Lately I find myself reflecting on the Brown sisters. As HuffPo reported last year, documentary photographer Nicholas Nixon has created an image of these four women, side by side, every year since 1975. The fortieth annual photograph recently appeared in the New York Times; the sisters are now between 55 and 65 years old. (See the entire series here.)
Like everyone else, I was blown away by the strength and luminosity of the images themselves, and the inevitability of their progression. As the Times notes, "The cumulative effect is dizzying and powerful. When 36 prints were exhibited in a gallery in Granada, Spain, viewers openly wept."
The fact that time is fleeting, that beauty changes, that waistlines thicken and skin grows slack -- although there was relatively little of that among these gorgeous gals, any of whom could have posed for the Lands' End catalog at any point in the past 40 years -- is perhaps a cause for tears. But what impressed me was the way in which these sisters have learned to draw from each others' strength.
The early images are all angles, bones and attitude; the four young women are facing different directions, nearly bursting from the frame in their impatience to head out and take on the world. Over time, they grow calmer, stronger -- sadder in some ways and more content in others.

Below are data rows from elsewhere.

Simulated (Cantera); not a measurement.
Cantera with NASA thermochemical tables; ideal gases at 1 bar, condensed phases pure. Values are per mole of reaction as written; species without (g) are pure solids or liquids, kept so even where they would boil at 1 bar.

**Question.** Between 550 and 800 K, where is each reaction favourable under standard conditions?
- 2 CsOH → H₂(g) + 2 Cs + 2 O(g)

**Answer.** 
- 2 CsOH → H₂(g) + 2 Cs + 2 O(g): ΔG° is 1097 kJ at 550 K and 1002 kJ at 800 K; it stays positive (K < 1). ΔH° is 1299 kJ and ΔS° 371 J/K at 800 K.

Most of all, they begin to support each other. It's not the fierce protectiveness of youth, which pushes the outside world away, but a quiet hand on the back of the neck or an arm around the waist. As the years go by, there are many more of these. The sisters visibly lean in to the comfort of each others' love, and as they do, their expressions become softer, more grateful, and infinitely more beautiful.
There's a saying making the rounds on Facebook (attributed to Buddha, but really, who knows): "In the end, only three things matter -- how much you loved, how gently you lived, and how gracefully you let go of things not meant for you." The Brown sisters seemed to have learned this lesson well. Now it's my turn.